Both results are actually equivalent. You can prove one from the other.
Regarding the first result:
Let $\mathcal{C}$ be a class of subsets of $\Omega$ closed under finite intersections and containing $\Omega$. Let $\mathcal{B}$ be the smallest class containing $\mathcal{C}$ which is closed under increasing limits and by difference. Then $\mathcal{B} = \sigma ( \mathcal{C})$.
Some books call it "Monotone Class Theorem", although this is not the most usual naming.
A class having $\Omega$, closed under increasing limits and by difference is called a "Dynkin $\lambda$ system". A non-empty class closed under finite intersections is called a "Dynkin $\pi$ system".
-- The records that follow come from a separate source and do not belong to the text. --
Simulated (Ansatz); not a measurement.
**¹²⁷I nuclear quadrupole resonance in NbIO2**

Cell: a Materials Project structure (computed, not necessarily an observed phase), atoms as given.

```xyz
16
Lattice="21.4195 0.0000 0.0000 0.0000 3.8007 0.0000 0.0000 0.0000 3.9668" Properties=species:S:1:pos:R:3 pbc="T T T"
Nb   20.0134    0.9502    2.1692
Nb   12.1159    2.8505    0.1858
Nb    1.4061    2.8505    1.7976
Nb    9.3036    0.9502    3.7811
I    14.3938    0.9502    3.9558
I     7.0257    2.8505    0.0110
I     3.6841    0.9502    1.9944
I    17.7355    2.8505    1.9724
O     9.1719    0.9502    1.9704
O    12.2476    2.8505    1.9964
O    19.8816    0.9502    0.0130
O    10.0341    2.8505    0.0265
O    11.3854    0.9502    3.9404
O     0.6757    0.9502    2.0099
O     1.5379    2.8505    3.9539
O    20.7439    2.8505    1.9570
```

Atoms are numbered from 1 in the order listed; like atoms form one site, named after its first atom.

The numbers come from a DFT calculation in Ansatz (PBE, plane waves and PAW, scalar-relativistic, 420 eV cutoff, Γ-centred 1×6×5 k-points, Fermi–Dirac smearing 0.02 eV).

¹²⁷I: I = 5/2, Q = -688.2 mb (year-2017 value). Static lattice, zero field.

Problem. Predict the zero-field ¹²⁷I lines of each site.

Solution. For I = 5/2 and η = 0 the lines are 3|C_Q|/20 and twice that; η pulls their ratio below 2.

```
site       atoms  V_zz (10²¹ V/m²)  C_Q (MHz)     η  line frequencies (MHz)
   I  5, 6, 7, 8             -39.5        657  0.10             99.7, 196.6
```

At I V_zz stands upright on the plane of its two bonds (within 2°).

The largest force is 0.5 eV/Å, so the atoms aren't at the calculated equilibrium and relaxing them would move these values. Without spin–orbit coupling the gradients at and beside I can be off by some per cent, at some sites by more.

The result above can be divided in two results
1.a. A $\lambda$ system which is also a $\pi$ system is a $\sigma$-algebra.
1.b. Given a $\pi$ system, the smallest $\lambda$ system containing it is also a $\pi$ system.
Some books call result 1.a (or result 1.b) "Dynkin $\pi$-$\lambda$ Theorem.
Some quick references is
https://en.wikipedia.org/wiki/Dynkin_system
The second result
Let $G$ be an algebra of sets and define $M(G)$ to be the smallest monotone class containing $G$. Then $M(G)$ is precisely the $\sigma$-algebra generated by $G$, i.e. $\sigma(G) = M(G)$.
Where a monotone class in a set $R$ is a collection $M$ of subsets of $R$ which contains $R$ and is closed under countable monotone unions and intersections.
is usually called "Monotone Class Lemma" (or theorem) you can find it in books like Folland's Real Analysis or Halmos' Measure Theory. In fact, Halmos presents a version of this result for $\sigma$-rings.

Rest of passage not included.